The only mushrooms I knew growing up were the little button ones you got in the supermarket or the even smaller ones that grew in the fields behind our house that made you feel like you just joined Alice down the rabbit hole.
I was unaware of the beautiful bounty that occupied our native woodlands, the wild edibles that had a long culinary tradition in Ireland. It seems the Vikings loved to make soup with them. The Celts before them probably added them to stews of rabbit or hare. Before that we can only guess how ancient immigrants choose to cook their mushrooms.
Most mushrooms grow in the autumn, except for a few prize ones that pop up in the spring. While it’s still a bit early for St George’s mushrooms, morels have started to appear in the last few weeks.
If you’re lucky, you’ll find some at the many farmers markets that are dotted around the country. I see on Instagram that Ballyhoura mountain mushrooms have been selling in Mahon farmer’s market.
Last week, a forager dropped some into Aniar. He had found them in Mayo. If you’ve never seen a morel, you’re in for a surprise. It truly is one of nature’s beauties. Its structure reminds me of a Gothic church. I’m always fascinated how nature produces these shapes.
Morels have a distinctive honeycomb appearance, due to the network of ridges with pits composing its wonderful fruit body.
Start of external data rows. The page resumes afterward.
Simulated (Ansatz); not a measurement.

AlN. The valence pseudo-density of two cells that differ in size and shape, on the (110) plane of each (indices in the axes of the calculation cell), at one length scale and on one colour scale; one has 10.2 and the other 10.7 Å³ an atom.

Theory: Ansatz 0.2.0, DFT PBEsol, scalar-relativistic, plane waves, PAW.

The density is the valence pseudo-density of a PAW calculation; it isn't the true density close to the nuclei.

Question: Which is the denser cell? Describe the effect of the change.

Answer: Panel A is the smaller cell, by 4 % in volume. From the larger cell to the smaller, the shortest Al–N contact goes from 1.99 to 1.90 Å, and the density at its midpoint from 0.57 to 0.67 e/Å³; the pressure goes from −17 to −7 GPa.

A classic combination of morels is either in a thick creamy tagliatelle or with chicken. Both have white wine in their base. For a nice Irish twist, I think a dry cider is a suitable alternative.
Fry your morels in a little oil. Then add equal parts chicken stock and cider, say about 300ml in total. Reduce by half and then add a good 150ml of cream.
Bring to the boil and then season with sea salt.
This sauce goes well with pan- fried chicken or even to accompany a whole roast chicken. Of course, morels are wonderful by themselves, fried in duck fat and fresh thyme.